[E-Lang] Draft Kernel-E DTD & Sketch of translation to debugg able Java

Karp, Alan alan_karp@hp.com
Wed, 27 Sep 2000 09:05:39 -0700


We faced many of these protocol issues when designing e-speak, since we knew
we had to allow the ends of the communication to be written in different
languages.  The only viable solution when you want to deal with more than
one or two of them is an intermediate language.  

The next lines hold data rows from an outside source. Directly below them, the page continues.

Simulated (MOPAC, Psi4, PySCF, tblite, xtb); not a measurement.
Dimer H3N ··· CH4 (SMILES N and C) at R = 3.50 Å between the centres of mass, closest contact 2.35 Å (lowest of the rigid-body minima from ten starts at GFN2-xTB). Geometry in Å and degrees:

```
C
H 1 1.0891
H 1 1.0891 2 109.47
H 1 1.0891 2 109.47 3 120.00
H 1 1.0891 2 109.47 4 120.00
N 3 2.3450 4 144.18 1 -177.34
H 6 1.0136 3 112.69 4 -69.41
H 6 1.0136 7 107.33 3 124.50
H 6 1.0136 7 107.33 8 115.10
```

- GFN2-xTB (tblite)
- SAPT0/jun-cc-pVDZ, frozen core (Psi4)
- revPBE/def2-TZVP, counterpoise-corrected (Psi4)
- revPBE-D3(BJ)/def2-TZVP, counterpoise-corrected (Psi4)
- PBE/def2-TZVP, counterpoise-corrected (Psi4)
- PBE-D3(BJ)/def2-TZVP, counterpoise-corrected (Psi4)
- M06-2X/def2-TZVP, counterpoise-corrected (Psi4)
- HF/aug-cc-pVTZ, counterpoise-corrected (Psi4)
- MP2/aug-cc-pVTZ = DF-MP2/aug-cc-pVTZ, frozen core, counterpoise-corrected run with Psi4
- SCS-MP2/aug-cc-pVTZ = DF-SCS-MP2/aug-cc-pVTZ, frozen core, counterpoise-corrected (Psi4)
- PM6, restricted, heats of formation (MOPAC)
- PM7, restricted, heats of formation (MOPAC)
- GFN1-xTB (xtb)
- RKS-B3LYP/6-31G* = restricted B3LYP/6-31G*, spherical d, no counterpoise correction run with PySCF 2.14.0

In the first incarnation, the protocol was ASCII strings on sockets.  People
snickered because it was so simple, but isn't that what XML is?  ASCII
strings are very nice for debugging; telnet to the port and start typing.
However, there is substantial overhead in translating between binary and
ASCII.  At that time, we were concerned with latency, so we abandoned that
approach.

Our first hope was that we could define the communication as the Java
serialization of an object.  It's a well-defined format that covers
everything you'd like to represent.  All you need is to have code in your
language to produce the right bytes.  It's not hard.  I've written a Perl
script to produce the format and a Python script to parse it.  Hence, RMI
serialization is as "language independent" as any other binary format.
Unfortunately, we found this format to be overly verbose.  For example,
sending a single byte resulted in a 380 byte message.  That's why e-speak
Beta 2.2 used its own serialization.  This format used a single byte to
denote the base and e-speak types and an escape mechanism to extend this
flag to more than one byte for user-defined types.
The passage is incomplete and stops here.